2007-01-24 2 min read Books marco

jPod is the kind of book that makes me feel very ambivalent: lots of promise, but a lot of annoyance going along with it. In this, it reminds me of {moscontentlink:Eggers}: an ambitious novel, some excellent writing, but a lot of stuff that is completely unrelated to the main thread. In other words: it could have been a great book, but its shortcomings make it just enjoyable.
The story line follows a bunch of game developers whose last names start with the letter J – they are all placed in neighboring cubicles in a forced cohabitation from which they cannot escape. The jPodders are very different from each other, and their families play active roles in the novel.

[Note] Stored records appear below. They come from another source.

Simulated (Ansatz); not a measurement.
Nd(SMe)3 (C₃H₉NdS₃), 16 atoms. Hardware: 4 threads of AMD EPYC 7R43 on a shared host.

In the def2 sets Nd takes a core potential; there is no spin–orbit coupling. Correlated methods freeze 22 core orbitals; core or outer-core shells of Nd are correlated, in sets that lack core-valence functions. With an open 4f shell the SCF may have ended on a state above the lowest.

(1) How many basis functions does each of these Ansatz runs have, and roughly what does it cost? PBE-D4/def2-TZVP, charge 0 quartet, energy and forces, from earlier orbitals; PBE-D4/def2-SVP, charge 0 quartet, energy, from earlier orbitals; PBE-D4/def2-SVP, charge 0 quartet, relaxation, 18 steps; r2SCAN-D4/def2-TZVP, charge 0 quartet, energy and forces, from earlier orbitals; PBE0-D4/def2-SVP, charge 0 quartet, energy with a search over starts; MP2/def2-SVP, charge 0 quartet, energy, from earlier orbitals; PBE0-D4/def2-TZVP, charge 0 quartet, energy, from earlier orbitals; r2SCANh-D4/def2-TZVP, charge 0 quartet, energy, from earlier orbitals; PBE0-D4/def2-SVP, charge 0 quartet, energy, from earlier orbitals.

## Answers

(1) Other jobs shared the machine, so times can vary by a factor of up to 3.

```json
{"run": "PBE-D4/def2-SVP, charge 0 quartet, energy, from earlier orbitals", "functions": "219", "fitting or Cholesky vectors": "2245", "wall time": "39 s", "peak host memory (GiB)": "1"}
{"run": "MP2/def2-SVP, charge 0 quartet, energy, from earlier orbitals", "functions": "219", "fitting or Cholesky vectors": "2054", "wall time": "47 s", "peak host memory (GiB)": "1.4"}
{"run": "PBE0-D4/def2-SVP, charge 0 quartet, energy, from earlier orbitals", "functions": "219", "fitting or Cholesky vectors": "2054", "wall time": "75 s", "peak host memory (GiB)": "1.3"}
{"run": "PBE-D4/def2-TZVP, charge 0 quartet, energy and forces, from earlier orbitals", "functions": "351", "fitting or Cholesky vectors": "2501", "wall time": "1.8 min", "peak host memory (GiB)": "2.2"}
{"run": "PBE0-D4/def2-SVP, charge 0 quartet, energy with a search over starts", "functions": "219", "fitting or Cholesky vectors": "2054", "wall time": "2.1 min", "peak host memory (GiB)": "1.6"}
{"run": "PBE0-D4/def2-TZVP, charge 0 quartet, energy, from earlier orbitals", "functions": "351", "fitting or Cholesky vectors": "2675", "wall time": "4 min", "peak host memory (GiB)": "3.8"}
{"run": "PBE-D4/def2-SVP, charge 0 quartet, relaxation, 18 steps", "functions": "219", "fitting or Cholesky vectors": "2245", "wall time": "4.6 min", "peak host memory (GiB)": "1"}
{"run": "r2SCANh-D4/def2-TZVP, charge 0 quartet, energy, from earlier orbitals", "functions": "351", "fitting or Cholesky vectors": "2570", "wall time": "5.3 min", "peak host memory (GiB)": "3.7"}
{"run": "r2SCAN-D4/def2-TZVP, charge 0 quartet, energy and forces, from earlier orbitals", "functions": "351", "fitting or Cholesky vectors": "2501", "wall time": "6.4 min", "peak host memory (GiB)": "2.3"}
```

It’s about a murder, about a Chinese immigrant smuggler ring, about game development and game development companies, and about Vancouver, B.C. Douglas Coupland, who amused me beyond means with his earlier novel, Microserfs, moved to B.C. and gives us an interesting view of his own surroundings.
Mr. Coupland’s skill as a writer is obvious, and nothing has been lost in the move. Success stories like Microserfs and Generation X are not flukes, and the writing in jPod flows superbly. The story line is coherent and works pretty well. So what’s the hangup?
jPod suffers from two major flaws: its characters, much in line with other Coupland books, are caricatures of themselves. You can stick a label onto each one of them, and the character will not deviate, a Borg drone in a Coupland novel.
The second issue is an innovative narrative device that just doesn’t work at all: Douglas Coupland inserts himself into the book as an active character. Initially, that’s by simple remote reference: “You are behaving like a character in a Douglas Coupland novel.” Later, the main character and first person narrator will meet Coupland on a plane. Even later, Coupland will create a startup and hire everyone in jPod, except the narrator into it.
I am not sure what Mr. Coupland was trying to accomplish, but it sounds terribly contrived and horribly self-serving. Maybe there was an attempt to be innovative, but I am pretty sure this is the kind of innovation that goes hand in hand with human cloning and therrmonuclear war. To paraphrase a successful Nike slogan: Just Don’t Do It.